Brexit border bedlam costing Britain billions

4 June 2024

Brexit border bedlam costing Britain billions

The British government’s aim to have “the most effective border in the world” is a long way off, according to the country’s National Audit Office (NAO), which found that repeated delays have meant ongoing uncertainty, increase in risk and the addition of unnecessary costs.

Yesterday, the NAO released a study examining whether the UK government is on course to implement an “efficient and effective trade border”, after its decision to leave the EU changed how goods are traded between the UK and the EU.

The study highlighted that traders have faced additional administrative burdens and costs in moving goods across the EU-GB border since the UK left the EU.

Per annum, it estimated traders had incurred an additional £7.5bn in tax, £54m in the cost of sanitary and phytosanitary (SPS) controls and a further forecast £469m in SPS controls and safety and security declaration (SSD) requirements that will be put in place under the new broader target operating model (BTOM).
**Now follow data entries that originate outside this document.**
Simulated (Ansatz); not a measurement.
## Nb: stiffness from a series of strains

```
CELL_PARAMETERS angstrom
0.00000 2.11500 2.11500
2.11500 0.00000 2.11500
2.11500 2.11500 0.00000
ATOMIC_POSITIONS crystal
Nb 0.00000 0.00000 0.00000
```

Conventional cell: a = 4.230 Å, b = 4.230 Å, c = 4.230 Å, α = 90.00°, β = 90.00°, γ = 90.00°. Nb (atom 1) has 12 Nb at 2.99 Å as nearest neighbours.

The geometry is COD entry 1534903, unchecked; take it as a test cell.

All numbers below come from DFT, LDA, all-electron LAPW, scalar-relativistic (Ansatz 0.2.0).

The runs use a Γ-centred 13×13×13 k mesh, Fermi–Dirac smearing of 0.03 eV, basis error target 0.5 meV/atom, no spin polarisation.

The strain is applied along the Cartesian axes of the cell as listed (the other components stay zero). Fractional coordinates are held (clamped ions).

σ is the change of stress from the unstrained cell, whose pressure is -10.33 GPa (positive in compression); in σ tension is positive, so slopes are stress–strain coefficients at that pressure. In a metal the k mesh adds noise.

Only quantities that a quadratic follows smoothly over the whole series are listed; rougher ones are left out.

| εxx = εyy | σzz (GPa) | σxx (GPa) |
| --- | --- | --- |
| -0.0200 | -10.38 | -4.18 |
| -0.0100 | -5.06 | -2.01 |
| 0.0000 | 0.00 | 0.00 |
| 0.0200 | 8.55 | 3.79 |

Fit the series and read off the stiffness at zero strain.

The government planned to introduce most import controls, including customs checks, SSDs and most SPS controls by October 2024, but the report highlighted that this has been delayed five times.

These delays resulted in the government spending money on infrastructure and staff that were ultimately not needed, and it has also made it harder for stakeholders to plan, the NAO claimed.

It said: “Repeated delays in implementing controls have meant ongoing uncertainty and an increase in risk, and the government and border stakeholders have also incurred unnecessary costs.

“This could have been avoided if the government had established a clearer vision of how the border should operate from the start and had taken a more strategic and planned approach to implementation.”

The NAO report also noted that the UK has faced increased biosecurity risk due to the phased approach to introducing full import controls.

In response to the report, the British International Freight Association (Bifa) said: “In light of the comments made in the NAO’s report, it is not surprising that BIFA members are losing confidence in the government’s ability to deliver that clarity; without which the UK’s international supply chains remain at risk.”

The NAO offered several recommendations to the government, including reviewing the effectiveness of new control measures, having a plan to monitor compliance and ensuring all ports have sufficient staffing and infrastructure to operate controls.

Bifa urged the UK government to “take on board” the NAO’s comments and provide clarity for businesses “with a realistic and workable timeline which will allow sufficient planning and implementation time.

“A particular point that Bifa has made on behalf of its members is the lack of detailed guidance issued by some government departments, which has adversely affected trade flows,” it said.

This was echoed by the Road Haulage Association (RHA) which expressed dismay at the report’s findings.

“We are deeply concerned to read this report detailing the level of delays in the introduction of the new border model, and particularly the Single Trader Window,” RHA public affairs manager Ashton Cull said.
“The overspend on infrastructure and staffing is also of concern to us, particularly when we are receiving reports from members that significant delays are being caused by a lack of resource at Sevington.
“What the road haulage industry needs above all else is clarity and certainty on timelines and costs, and we hope this report can encourage more openness on these points from government,” he added.
The government estimated that it will spend at least £4.7 billion to implement new border arrangements relating to the EU exit and improve the performance of cross-border traffic.